You know that feeling when you finally do something you've been working up the courage to do for years and then when you do, instead of feeling that heady sense of accomplishment, you're more sick to your stomach than anything else?
When I broke my silence, I was prepared to feel a little safer, a little more alive, and maybe even a little more in control. So far, I have felt unbelievably lost and in spite of all the kind words, I have allowed the hateful words of a few mar what should have been an incredible start to a new, ever-understanding, stronger than I could have imagined, support system.
Why is hate such a strong fuel for some people?
What do they gain from judging others so unfairly and without reason?
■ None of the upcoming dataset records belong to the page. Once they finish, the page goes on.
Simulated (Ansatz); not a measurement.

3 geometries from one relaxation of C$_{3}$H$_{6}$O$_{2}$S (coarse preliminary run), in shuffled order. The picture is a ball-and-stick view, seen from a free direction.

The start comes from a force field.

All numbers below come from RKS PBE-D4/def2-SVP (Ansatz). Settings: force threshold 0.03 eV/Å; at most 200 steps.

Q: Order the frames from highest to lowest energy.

Is it because they are so self-loathing?
Is it because they are missing some vital part in their make up that keeps them from feeling remorse, empathy, sympathy, any good human emotion at all?
I just don't get it.
It always catches me off guard and even though there is that part of me that wants to retaliate and retort, more than anything else, it increases my desire to just curl up in a ball and forget my plans for the future. The plans that involved me taking a stand, forgetting the failure of establishments that are supposed to protect and save. Rather than delving into this world where everyone knows what happened to me and are sending me thousands of words of kindness, love, and hope, I want to just shut it all off. It makes me feel as if it would just be easier to shove it all back in that safe-guarded prison of my mind and pretend I can manage on my own.